When Romek Wajsman was liberated from the brutal concentration camp of Buchenwald in 1945, both his physical and emotional selves had been subjected to unfathomable torments. Only fourteen years old, Romek, who would later assume the name Robbie Waisman as an emigrant to Canada, had lived before the war in a small Polish shtetl. Along with 472 other young boys whose families could not be located, he was rescued and sent to safety and planned rehabilitation in France. Although professionals and other kind adults at his group home optimistically intended to restore Romek to health, they were unable to understand the trauma he had undergone. In this deeply honest memoir, Boy from Buchenwald, Waisman describes his life before deportation and the horrors of being a child in Buchenwald. He unflinchingly analyzes the wounded young adult he had become and the process through which he gradually learned to start his life over while remaining faithful to the past that he had irrevocably lost.
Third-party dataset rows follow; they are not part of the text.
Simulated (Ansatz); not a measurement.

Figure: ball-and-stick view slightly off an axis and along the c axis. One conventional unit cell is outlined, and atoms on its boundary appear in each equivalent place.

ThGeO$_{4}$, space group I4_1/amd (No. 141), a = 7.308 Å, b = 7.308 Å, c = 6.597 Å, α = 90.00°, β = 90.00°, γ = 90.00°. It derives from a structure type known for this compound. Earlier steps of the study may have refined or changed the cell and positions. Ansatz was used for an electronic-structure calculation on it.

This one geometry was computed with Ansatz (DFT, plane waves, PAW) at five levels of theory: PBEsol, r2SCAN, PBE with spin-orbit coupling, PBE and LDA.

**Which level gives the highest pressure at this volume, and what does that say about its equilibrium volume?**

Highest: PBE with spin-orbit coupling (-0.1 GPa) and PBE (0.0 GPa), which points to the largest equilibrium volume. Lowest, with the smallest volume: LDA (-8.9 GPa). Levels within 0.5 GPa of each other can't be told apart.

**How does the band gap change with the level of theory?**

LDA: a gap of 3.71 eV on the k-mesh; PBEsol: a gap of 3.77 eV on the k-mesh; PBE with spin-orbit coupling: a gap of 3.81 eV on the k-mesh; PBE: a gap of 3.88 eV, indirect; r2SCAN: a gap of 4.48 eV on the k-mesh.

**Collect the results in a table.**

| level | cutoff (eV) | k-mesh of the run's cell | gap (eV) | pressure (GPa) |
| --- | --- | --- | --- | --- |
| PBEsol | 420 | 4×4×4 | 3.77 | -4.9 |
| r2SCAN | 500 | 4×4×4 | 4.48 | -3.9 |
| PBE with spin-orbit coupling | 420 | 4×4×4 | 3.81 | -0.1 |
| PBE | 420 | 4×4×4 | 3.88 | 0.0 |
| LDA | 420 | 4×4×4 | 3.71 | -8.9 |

Young readers who may be unfamiliar with Holocaust memoirs will learn about the devastating experience of children separated from the parents and deprived of their humanity, but even those who have read Holocaust sources will gain both knowledge and hope from this book. Waisman chronicles his ambivalence with great insight as he looks back from the perspective of a long and successful life to the child he used to be. All human values were obviously distorted beyond recognition under the Third Reich. Waisman shows through his own eyes exactly what it felt like to be the victim of Nazi terror and then painfully put the pieces of his psyche back together and return to life. He avoids easy conclusions and focuses on the individual coping strategies that he and other young survivors adopted.
Waisman mourns his Jewish life before the war, reminiscing about his parents, siblings, and the customs and rituals of Jewish life that would never again hold the same meaning for him. Working as slave labor in a Nazi munitions factory, Romek listens to the warning of a fellow inmate about the dangers of internalizing hatred and becoming demoralized. Yet he is unable to ignore the obvious fact that survival in the camp became the paramount concern, with Jews from different communities turning against one another. After American soldiers freed them from their hell, he admits that he and other “Buchenwald boys” dealt with their rage by “stealing from Weimar families and shops, vandalizing homes and public buildings, and trying to kill one another.” This is not a comfortable message, but Waisman articulates the reality that surviving the camps was a beginning, not the definitive assurance of, a new life.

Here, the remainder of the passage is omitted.